Later curators, then, and especially my esteemed colleague Wen Fong, had to build up the Met’s collection of Song-Yuan paintings from other sources; and the principal source on which he depended, wisely, was C. C. Wang. Wen Fong managed to arrange for the purchase of two large groups of paintings from Wang--one of them shortly before he joined me and others on the month-long trip in 1977 of the Old Chinese Painting Delegation to China, which I led as Chairman, and which included several other scholars who had criticized Wen Fong’s group purchase from C. C. Wang, so that there was still some tension in the air as we made our way around China. My own view, then and now, was that although my own choices from Wang’s holdings might have been somewhat different, the purchase was on the whole a wise one. And another group, purchased from C. C. Wang in the late 1990s by Wen Fong’s brother-in-law Oscar Tang for eventual gift to the Met, was also on the whole a wise one. (I will discuss below the single inclusion, in my opinion, of a painting that should not be there, the landscape titled “Riverbank.”)
The Metropolitan Museum of Art’s collection of old Chinese paintings was also greatly augmented by their acquisition in 1981, partly as a gift, partly by purchase, of paintings from the private collection of John M. Crawford Jr. As noted above, Crawford had sold a single Song painting, the great “Red Cliff” handscroll by Qiao Zhongchang, to the Nelson-Atkins Museum in Kansas City, as a tribute to his long friendship with Laurence Sickman--the two often traveled together, and this was a painting that Sickman especially coveted for his museum. It is included in the present exhibition. But the remaining Crawford paintings that went to the Met, including an important handscroll ascribed to Guo Xi and an album of Song-period paintings (two of which are the present exhibition--one by Liang Kai, the other attributed to Ma Yuan), greatly enhanced the Met’s holdings of early Chinese paintings. Nearly all the Song and earlier Chinese paintings owned by the Metropolitan are included in Wen Fong’s excellent 1992 picture-catalog Beyond Representation: Chinese Painting and Calligraphy, 8th-14th Century.

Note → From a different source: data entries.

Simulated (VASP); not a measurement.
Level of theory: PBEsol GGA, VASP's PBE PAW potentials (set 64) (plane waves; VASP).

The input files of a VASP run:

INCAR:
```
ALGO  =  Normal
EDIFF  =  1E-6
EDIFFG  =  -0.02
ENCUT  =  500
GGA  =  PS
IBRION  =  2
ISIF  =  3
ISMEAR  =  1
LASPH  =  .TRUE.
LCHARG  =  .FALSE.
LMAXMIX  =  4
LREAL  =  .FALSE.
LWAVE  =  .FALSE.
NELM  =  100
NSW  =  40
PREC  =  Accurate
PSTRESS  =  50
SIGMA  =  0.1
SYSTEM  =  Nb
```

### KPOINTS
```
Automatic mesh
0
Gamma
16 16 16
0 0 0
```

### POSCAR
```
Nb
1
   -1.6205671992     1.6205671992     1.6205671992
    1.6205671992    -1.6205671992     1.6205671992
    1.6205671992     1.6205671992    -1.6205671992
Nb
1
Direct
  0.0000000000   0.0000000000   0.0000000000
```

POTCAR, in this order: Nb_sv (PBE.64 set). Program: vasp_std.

John Crawford was originally a collector of old manuscripts and fine printing, and a prominent member of the Grolier Club in New York (where his Chinese painting collection was first exhibited!). Completely un-knowledgeable about Chinese painting himself, he had depended on a remarkable dealer, now unjustly forgotten, named Joseph Umeo Seo, who had once been a member of the Yamanaka team in Japan and Beijing, and had an especially good eye for calligraphy. Nearly all the paintings came from a dangerous source: the artist/dealer/forger Zhang Daqian. That none of Zhang’s fakes and forgeries ended up among Crawford’s purchases (to my knowledge) is a tribute to the good eye of Seo. But for reasons I don’t understand, Seo came to be neglected, and received not even a mention, much less an invitation, at the 1985 symposium that celebrated the Met’s acquisition of the paintings. Crawford was, among his other weaknesses, a vindictive man, and he may well have dictated the absence of Seo to the organizers, because the two had reportedly had a falling-out of some kind. Reports are that Crawford was forced to sell his paintings to the Met, not his original choice, when he lost a great deal of money through being the victim, or mark, in a large-scale confidence game. That, if true, would also be typical of Crawford, who was the flabby (both physically and intellectually) son of a strong father who had made the family fortune as an inventor of oil-drilling equipment--a fortune that Crawford dissipated freely.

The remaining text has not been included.